**Updates IFEX alerts of 11 and 6 January 2000** (RSF/IFEX) – In a 12 January 2000 letter to Minister of Home Affairs Datuk Seri Ahmad Badawi, RSF protested the arrest of Zulkifli Sulong, editor of “Harakah”. RSF considers that the charges brought against him by the authorities constitute a further step in the government’s policy […]

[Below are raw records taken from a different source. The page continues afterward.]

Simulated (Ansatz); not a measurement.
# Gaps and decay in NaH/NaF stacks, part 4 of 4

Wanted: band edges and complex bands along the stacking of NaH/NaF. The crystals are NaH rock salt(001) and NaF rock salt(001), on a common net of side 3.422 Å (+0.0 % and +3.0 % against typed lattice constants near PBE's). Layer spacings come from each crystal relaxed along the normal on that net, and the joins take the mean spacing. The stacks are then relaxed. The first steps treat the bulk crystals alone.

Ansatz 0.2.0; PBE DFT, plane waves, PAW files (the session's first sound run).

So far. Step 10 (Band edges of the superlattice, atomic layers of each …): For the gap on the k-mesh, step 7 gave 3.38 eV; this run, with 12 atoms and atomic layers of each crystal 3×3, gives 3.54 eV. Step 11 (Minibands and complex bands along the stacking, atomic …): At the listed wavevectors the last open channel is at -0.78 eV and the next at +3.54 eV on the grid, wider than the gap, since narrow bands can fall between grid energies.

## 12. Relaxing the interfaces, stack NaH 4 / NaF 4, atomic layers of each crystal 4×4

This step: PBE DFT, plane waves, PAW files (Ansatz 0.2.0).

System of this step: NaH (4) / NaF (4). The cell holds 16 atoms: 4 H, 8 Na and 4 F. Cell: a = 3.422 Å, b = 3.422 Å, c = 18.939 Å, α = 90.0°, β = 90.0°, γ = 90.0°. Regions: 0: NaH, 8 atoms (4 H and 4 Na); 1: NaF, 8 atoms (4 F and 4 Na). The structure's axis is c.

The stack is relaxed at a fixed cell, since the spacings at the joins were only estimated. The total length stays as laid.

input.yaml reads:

**Updates IFEX alerts of 11 and 6 January 2000**
(RSF/IFEX) – In a 12 January 2000 letter to Minister of Home Affairs Datuk Seri Ahmad Badawi, RSF protested the arrest of Zulkifli Sulong, editor of “Harakah”. RSF considers that the charges brought against him by the authorities constitute a further step in the government’s policy of gagging the opposition press. The organisation called on the minister to “ensure a fair trial for Zulkifi Sulong” and recalled that “a jail sentence or an overly-heavy fine would be a serious infringement of press freedom.” In July 1992, the United Nations Commission on Human Rights underlined that detention as punishment for the expression of an opinion was “one of the most reprehensible ways to impose silence”.
According to RSF’s information, on 12 January, Sulong and Chia Lim Thye, editor and publisher of the biweekly “Harakah”, were arrested and held for several hours at a police station in Kuala Lumpur. Sulong went to the police station after an arrest warrant was issued against him. The editor of the biweekly, published by Islam Se-Malaysia (PAS, Islamist), was released on bail and will be tried on 13 January. He was charged under the Sedition Law with publishing a 2 August 1999 article written by an opposition leader which accused the media of supporting the legal authorities in their prosecution of former Deputy Prime Minister Anwar Ibrahim. On 24 December, the Home Affairs Ministry threatened “Harakah” with sanctions if sales of the newspapers were not limited to party members. A few days earlier, the biweekly was banned from newsstands.